Wednesday, July 25, 2007

Castles in Spain

[posted by Callimachus]

In a mythical land, a very rich man decides "Poverty is the great moral issue of our century," and he runs for president based on that message.

His essential problem is that his program expects the poor to 1. recognize themselves as hopelessly poor and 2. identify the federal government as the paternal institution that will lead them out of it because they can't do it themselves. That tends not to be how people in this mythical land think of themselves or their world.

But the thing his critics most concentrate on is not this, but his own wealth. Which is odd because his critics are often able to articulate the argument that the best way to make everyone less poor also allows some people to become extremely, obscenely rich. And that if you simply transfer wealth from the rich to the poor, the poor get no better. Like Dolly Levi, they know "Money is like manure," you have to spread it around in a way that makes things grow.
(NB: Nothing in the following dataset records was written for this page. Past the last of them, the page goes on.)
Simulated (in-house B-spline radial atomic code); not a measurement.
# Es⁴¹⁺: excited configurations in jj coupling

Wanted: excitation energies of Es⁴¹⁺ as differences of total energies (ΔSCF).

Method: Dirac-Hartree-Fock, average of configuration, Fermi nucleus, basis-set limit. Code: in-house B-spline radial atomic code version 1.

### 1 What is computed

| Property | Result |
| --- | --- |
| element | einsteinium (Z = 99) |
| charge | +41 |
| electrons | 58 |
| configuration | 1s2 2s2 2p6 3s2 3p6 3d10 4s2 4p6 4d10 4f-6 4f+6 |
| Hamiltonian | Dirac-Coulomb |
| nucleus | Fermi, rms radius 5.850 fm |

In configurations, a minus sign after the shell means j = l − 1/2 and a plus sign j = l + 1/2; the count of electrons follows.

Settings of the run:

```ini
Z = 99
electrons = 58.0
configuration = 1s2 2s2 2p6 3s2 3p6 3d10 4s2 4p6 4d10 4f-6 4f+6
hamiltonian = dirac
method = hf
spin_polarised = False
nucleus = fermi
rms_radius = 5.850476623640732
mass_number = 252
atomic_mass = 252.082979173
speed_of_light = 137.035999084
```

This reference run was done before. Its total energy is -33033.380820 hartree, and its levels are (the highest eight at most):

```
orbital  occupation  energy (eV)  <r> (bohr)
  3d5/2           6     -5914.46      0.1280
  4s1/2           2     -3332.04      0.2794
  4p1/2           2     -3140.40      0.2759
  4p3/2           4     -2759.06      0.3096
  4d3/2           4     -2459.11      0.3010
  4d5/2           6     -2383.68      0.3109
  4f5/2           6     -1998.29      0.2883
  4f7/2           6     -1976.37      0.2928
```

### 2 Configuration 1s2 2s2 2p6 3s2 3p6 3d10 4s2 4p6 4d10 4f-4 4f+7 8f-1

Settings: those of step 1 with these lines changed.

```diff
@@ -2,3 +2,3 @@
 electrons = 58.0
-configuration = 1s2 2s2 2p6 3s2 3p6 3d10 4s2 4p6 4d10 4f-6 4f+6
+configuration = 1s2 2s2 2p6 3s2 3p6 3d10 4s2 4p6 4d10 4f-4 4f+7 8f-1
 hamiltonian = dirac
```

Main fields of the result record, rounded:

Like, if the rich man has a chance to build a small, modest house he might spend $80,000 and that will make 100 working people somewhat richer -- from the filing clerk at the deeds office to the bricklayer to the subcontractor who provides the cement mixer. But if he builds a big honking mansion, he might spend millions and make 1,000 working people somewhat richer. Or if he gets a $20 Cost Cutters haircut and tips $2, that's $2 in some stylist's pocket. But if he spends hundreds on his hair ... you get the idea.